The right hand side can then be replaced by empirical samples
as $\sum_{t} I(h(x_t)=a_t) r_{a,t}$ for hypotheses
in a hypothesis space $\cH$. The quality of this estimation
can be obtained with uniform convergence learning bounds.
\section{Exploration with the Epoch-Greedy algorithm}
\label{sec:epoch-greedy}
The problem of treating contextual bandits as standard bandits is
that the information in $x$ is lost. That is, the optimal arm to
pull should be a function of the context $x$, but this is not
captured by the standard bandits setting.
An alternative approach is to regard each hypothesis $h$ as a separate
artificial ``arm'', and then apply a standard bandits algorithm to
these artificial arms. Using this approach,
let $m$ be the number of hypotheses, we can get a bound of $O(m)$.
However, this solution ignores the fact that
many hypotheses can share the same arm so that choosing an arm yields
information for many hypotheses.
For this reason, with a simple algorithm, we can get
a bound that depends on $m$ logarithmically, instead of $O(m)$ as
would be the case for the standard bandits solution discussed above.

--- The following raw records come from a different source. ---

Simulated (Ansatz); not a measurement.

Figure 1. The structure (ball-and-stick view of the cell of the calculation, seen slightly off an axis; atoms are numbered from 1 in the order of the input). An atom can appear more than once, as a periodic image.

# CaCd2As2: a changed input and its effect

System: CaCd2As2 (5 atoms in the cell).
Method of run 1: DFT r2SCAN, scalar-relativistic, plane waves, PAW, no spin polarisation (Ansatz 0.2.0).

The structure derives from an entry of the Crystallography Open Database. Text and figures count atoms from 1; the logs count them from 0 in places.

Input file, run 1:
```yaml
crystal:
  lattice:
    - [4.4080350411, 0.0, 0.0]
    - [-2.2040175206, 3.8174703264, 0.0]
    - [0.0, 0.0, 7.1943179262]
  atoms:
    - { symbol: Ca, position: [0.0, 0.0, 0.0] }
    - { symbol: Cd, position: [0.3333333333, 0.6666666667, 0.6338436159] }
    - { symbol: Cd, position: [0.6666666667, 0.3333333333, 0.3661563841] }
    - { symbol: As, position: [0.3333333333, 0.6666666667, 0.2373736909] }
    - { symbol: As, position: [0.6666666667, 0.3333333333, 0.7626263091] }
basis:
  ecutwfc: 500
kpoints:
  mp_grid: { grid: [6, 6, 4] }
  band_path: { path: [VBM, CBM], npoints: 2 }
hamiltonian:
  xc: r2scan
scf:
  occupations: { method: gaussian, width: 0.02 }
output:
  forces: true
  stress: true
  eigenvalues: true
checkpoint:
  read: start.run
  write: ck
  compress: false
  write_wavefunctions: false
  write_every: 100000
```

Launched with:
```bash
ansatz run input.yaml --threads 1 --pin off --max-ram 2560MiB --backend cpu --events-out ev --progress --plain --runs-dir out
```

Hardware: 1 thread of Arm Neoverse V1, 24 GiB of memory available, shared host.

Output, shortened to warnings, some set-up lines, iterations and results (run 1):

As discussed earlier, the key issue in the algorithm is to determine
when to explore and when to exploit, so as to achieve appropriate
balance. If we are given the time horizon $T$ in advance, and would
like to optimize performance with the given $T$, then it is always
advantageous to perform a first phase of exploration steps, followed
by a second phase of exploitation steps (until time step $T$). The
reason that there is no advantage to take any exploitation step before
the last exploration step is: by switching the two steps, we can more
accurately pick the optimal hypothesis in the exploitation step due to
more samples from exploration. With fixed $T$, assume that we have
taken $n$ steps of exploration, and obtain an average regret bound of
$\epsilon_n$ for each exploitation step at the point, then we can
bound the regret of the exploration phase as $n$, and the exploitation
phase as $\epsilon_n (T-n)$. The total regret is $n + (T-n)
\epsilon_n$. Using this bound, we shall switch from exploration to
exploitation at the point $n$ that minimizes the sum.
Without knowing $T$ in advance, but with the same generalization
bound, we can run exploration/exploitation in epochs, where at the
beginning of each epoch $\ell$, we perform one step of exploration,
followed by $\lceil 1/\epsilon_n \rceil$ steps of exploitation.
We then start the
next epoch.
After epoch $L$, the total average regret is no more than
$\sum_{n=1}^L(1+ \epsilon_n \lceil 1/\epsilon_n \rceil) \leq 3L$.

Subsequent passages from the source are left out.